Zawidzka-Manteuffel, Wanda (1906-1994)
female glass designer, female printmaker, female illustrator, female ceramic designer, female poster designer
- Banaś, Barbara, Szklane życiorysy. Polskie projektantki szkła (1945–2020), Wrocław 2023, s. 10
female glass designer, female printmaker, female illustrator, female ceramic designer, female poster designer
In 1926–1931, she studied at the Academy of Fine Arts in Warsaw where she attended classes of Miłosz Kotarbiński, Edmund Bartłomiejczyk and Władysław Skoczylas (printmaking and graphic design), Karol Tichy (ceramics), and Lucjan Kintopf (weaving). She graduated with an MFA in 1934 and joined KAGR, an association of artists specializing in advertising and graphic design. In 1935, she received a grant from the National Culture Fund and continued her education in Paris at the school of Paul Collin (1935–1937). After World War II, she joined the ŁAD Artistic Cooperative. She was a member of the Association of Polish Artists and Designers (ZPAP) and also of the Keramos Association of Ceramic Artists (from 1974).

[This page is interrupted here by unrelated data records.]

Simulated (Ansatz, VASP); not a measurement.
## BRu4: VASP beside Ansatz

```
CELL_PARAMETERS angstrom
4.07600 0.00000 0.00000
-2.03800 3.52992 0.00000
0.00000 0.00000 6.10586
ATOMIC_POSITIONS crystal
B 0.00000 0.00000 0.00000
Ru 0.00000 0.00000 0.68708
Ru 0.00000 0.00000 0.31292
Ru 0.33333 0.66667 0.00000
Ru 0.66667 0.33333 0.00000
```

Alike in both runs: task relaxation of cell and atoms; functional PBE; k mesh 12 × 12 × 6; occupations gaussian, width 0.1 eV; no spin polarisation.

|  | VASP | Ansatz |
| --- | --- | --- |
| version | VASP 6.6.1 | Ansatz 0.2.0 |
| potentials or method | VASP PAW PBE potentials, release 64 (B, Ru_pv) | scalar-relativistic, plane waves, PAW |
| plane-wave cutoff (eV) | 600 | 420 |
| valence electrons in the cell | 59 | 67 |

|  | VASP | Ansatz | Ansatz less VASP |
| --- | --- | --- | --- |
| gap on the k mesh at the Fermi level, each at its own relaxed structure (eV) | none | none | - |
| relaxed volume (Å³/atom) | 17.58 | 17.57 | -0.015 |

In the first postwar years, she collaborated with the state institutions newly established to implement and improve design standards in the nationalized industries: the Department of Manufacturing, the Bureau for Supervising Aesthetic Standards in Industrial Production, and then the Institute of Industrial Design. During this period, she co-designed chandeliers for public spaces (together with Halina Jastrzębowska and Henryk Gaczyński). She also designed one of the first pressed glass sets (called Perełki, literally “small pearls") serially produced by the “Ząbkowice" glassworks in Dąbrowa Górnicza after 1945. She also designed glassware for the “Sudety" Glassworks in Szczytna. In 1964–1979, she headed the in-house Design Studio the “Irena" glassworks in Inowrocław. From 1959, she represented the Association of Polish Artists and Designers in the Selection Committee of the Glass Industry.
In the 1950s, she designed for the Faience Factory in Włocławek and also designed textiles for the ŁAD Artistic Cooperative. Before and immediately after the war, she also illustrated children’s books. In the 1970s, she made jewelry and ceramic wares in her small ceramics studio located in ul. Walecznych in Warsaw.